WHERE OLD CARS END

Used vehicles from the West are exported to developing countries, where they continue to pollute.

While some old vehicles end up in wreckers who dismantle them safely, in many cases things are different. An old car has a good chance of ending up on a ship and moving further down the value chain. The destination of second-hand cars depends on where they are. Old Western European vehicles are usually shipped to Eastern Europe and when they reach the end of their useful life but are still fit for circulation, they move south to Africa instead. Cars discarded from North America are transported to the developing countries of South America. Vehicles from Asia are shipped across the continent until they stop being liked by that country’s consumers, and then make their way to Africa.

Between 2015 and 2020, 23 million second-hand light vehicles (cars, vans, SUVs and pick-ups) were exported worldwide. According to the United Nations Environment Program UNEP, two-thirds have been sent to developing countries. And once they get to the other side of the world, they continue to pollute.

It’s an old principle: out of sight, out of mind. In most Western countries, the most polluting vehicles are no longer able to circulate today. City governments tend to move cars away from the city centre, creating havens for bicycles and pedestrians, or there are those, like Norway, who plan to ban all internal combustion vehicles by 2026. However, these polluting vehicles are popping up in a new cities as quickly as they disappear from the previous ones. But with the increase in electric vehicle sales in richer countries, there is a risk that even more, polluting cars will end up in developing countries. Between 2015 and 2020, Africa imported a total of about 5.5 million used vehicles. There are many really cheap cars and, for example, in Uganda with only 500 euros you can buy and put on the road a super-polluted junk of over 13 years. As of January 2021, only 62 out of 146 developing countries had policies that UNEP described as “positive” or “very positive” regarding the import of used light commercial vehicles, limiting or banning the entry of older vehicles ten years old.

In addition to moving the source of pollution elsewhere globally, the trade-in used vehicles exacerbates air quality problems in developing countries. If all dirty cars are taken out of Western cities and sold to poorer countries, the problem of air quality is displaced abroad. For example, in the last decade the air quality in Kampala, the capital of Uganda, has deteriorated considerably.

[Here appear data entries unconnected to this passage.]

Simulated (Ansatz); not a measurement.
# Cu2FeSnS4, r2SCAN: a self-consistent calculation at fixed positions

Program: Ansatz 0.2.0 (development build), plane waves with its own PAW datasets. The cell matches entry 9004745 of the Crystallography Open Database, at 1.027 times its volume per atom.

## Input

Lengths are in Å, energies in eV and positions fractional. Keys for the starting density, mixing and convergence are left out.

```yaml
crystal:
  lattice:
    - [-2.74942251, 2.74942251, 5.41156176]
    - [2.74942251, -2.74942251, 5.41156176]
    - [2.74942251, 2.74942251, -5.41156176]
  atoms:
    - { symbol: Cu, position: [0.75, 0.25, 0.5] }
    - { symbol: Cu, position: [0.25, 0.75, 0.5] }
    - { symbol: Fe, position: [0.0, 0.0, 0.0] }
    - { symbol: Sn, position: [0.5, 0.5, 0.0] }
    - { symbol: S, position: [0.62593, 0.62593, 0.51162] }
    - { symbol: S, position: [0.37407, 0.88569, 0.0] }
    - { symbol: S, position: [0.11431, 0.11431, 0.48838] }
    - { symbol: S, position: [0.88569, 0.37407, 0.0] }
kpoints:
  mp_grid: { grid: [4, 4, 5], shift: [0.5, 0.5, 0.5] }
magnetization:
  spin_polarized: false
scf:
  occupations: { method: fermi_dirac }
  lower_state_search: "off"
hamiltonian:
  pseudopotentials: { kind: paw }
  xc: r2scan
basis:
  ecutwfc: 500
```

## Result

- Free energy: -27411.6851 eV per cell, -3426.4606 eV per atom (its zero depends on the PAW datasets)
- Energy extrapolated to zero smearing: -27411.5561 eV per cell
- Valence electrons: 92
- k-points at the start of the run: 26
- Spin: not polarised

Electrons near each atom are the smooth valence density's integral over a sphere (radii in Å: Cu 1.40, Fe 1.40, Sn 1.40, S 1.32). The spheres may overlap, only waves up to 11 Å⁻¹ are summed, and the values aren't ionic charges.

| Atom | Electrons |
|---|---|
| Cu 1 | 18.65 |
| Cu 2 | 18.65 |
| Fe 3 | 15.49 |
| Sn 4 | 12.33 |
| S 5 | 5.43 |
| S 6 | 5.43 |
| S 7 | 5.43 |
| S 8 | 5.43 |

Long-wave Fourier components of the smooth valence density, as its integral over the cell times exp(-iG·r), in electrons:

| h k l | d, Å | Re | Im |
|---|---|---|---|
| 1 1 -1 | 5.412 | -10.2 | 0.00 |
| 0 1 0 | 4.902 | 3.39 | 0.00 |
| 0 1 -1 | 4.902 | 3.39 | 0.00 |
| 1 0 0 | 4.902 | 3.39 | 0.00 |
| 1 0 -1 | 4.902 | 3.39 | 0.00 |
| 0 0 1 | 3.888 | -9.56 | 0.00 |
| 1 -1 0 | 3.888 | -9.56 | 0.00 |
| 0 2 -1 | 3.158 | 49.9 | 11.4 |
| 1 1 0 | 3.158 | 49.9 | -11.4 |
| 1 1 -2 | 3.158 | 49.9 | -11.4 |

In any case, that’s not all because there are at least two other problems; one related to the market and the other again to pollution. The first is that the continuous importation of used cars prevents (as with used clothes) the creation of African brands on a continental level… yes in north Africa and South Africa there are plants that produce cars but they are, also in this case. used lines and, in any case, they only assemble. The second problem is the fuel which is sold to African filling stations. In Africa, the oil companies have fewer regulations and controls regarding the quality of the fuel they market and the pollutants inside can be hundreds or even thousands of times higher than those allowed in Europe or North America!